Once the scan finishes, a calibration window lets you review the total density and adjust a multiplier (0.0 to 10.0) with a live preview of the resulting population. You can also tune all POI category weights directly through a curve editor in sandbox.
Rural areas feel emptier, urban centers feel denser. Modded maps are scaled automatically from their actual points of interest.
Migration, personality and interactions
Groups move independently of the player. Each group has a unique seed defining its personality: speed, stationing duration, sound sensitivity, roaming tendency, cohesion. No two groups behave the same.
They pick destinations among points of interest, generate noise-shaped waypoints and travel at their own pace. Movement is interpolated and smooth, no grid-walking or teleportation. Most start by roaming aimlessly before latching onto a destination.

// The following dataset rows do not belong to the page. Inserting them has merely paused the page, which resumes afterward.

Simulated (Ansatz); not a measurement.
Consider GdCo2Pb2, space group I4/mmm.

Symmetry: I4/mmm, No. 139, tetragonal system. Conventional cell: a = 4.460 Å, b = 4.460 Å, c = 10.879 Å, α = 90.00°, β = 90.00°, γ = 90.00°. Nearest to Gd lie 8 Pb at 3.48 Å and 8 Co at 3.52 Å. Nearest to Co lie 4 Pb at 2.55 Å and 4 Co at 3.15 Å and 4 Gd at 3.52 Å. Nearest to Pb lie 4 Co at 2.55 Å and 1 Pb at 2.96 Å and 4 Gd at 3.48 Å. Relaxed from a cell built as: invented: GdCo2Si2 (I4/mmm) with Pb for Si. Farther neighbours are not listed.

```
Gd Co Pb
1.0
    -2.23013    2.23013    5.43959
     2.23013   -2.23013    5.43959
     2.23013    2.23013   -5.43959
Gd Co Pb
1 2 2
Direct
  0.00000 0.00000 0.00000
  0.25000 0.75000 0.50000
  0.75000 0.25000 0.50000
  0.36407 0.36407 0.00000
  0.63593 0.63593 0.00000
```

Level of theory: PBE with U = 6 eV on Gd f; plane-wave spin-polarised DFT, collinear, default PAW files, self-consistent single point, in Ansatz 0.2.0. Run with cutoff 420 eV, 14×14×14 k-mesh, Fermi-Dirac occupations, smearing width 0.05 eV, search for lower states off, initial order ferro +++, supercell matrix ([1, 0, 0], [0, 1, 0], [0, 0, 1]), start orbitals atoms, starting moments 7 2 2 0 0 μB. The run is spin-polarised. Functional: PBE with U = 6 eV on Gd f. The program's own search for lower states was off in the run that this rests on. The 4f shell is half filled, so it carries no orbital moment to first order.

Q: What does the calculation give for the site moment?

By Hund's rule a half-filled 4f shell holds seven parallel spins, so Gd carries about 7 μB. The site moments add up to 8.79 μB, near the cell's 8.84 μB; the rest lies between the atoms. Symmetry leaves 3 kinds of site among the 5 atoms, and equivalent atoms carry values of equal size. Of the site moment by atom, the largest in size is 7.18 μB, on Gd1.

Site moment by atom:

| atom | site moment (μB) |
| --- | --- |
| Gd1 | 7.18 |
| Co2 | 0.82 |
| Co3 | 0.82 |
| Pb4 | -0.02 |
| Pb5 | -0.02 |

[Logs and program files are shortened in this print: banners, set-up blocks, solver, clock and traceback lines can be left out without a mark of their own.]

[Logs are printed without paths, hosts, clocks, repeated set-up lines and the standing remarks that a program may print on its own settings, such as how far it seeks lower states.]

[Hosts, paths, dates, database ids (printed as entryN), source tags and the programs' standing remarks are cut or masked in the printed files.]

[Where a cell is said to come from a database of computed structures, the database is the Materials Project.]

Groups are circles that interact on contact. When two overlap, zombies transfer progressively from the smaller to the larger. Large groups can split at destinations. In sparse areas they drop stragglers, in dense areas they absorb loners. Cities grow denser over time while rural zones thin out.
Mega Hordes
When a horde doubles its maximum size, it has a chance to enter a rare Mega state: it no longer fragments, no longer stops to rest, and relentlessly marches from one dense area to another. Mega hordes appear in a dedicated color on the sonar. Their duration is limited (24 hours average, 48 hours maximum), after which they organically dissolve.
Sound system
The mod captures world sounds (gunshots, alarms, vehicles, screams, the helicopter) and propagates them through all three layers.
Buffer individuals within range pursue the sound source for up to 60 seconds, remembering where they heard it. Groups receive a directional bias that pulls their trajectory toward the noise over time. Sensitivity varies per group based on personality.
Player Base Protection
Player constructions are detected and integrated into the obstacle system. Each constructed tile has durability based on its actual in-game health. Buffer zombies applying pressure against a wall gradually deplete its health. Individual zombies have little chance of breaching, but a horde can break through over several in-game hours depending on your materials and skills.
Each room is tracked independently. A room stays sealed as long as no chain of open doors or broken walls connects it to the outside. Lock your bedroom and it stays safe even if the front door is wide open. Vanilla buildings use the same per-room model once you visit them.
A dedicated Base Security Interface (accessible from the in-game side menu) lets you visualize breaches, open entries and construction health at a glance. All breach settings are adjustable in sandbox.
Vanilla game modes
The four vanilla game modes automatically apply the matching Living Hordes preset when picked on the New Game screen:
- Apocalypse becomes First Week: balanced reference, medium hordes, normal sound reactivity.
- Outbreak becomes Fast Week: same zombie dynamics as First Week, vanilla side gives more generous loot.
- Rising becomes Post-Apocalypse: fewer, calmer zombies, no construction damage.
- Extinction becomes Walking Dead: slightly more zombies scattered into countryside, slow relentless shuffle, light immobility tracking.
Custom Sandbox is untouched for players who want full control.
Immobility Tracking
Optional sandbox feature (disabled by default). If the player stays in the same area for an extended period, their attraction weight gradually increases, drawing more groups toward their position. Moodle indicators at 25%, 50% and 75% warn you when groups are closing in. Fully configurable.
Performance
A single Zombie Density slider (0-100%, default 25%) controls how many zombies the mod tries to keep alive around you. Combined with the adaptive performance scaler, the actual cap can also temporarily exceed your setting when the machine allows it.
The scaler isolates Living Hordes' own cost and only reacts to that, ignoring FPS drops caused by Java garbage collection, other mods or chunk loading. It learns your machine's baseline during the first minute of play, then keeps refining it during calm periods. Thresholds adapt to your hardware instead of using fixed values.
A debug overlay shows the scaler state (learning, locked, refining), and a Rebase button lets you restart the learning phase manually if you change hardware or mod setup. Settings can be adjusted mid-game from the options menu.
AI Disclosure
Developed with AI assistance for code. Design, architecture and decisions are my own. AI-only comments are removed.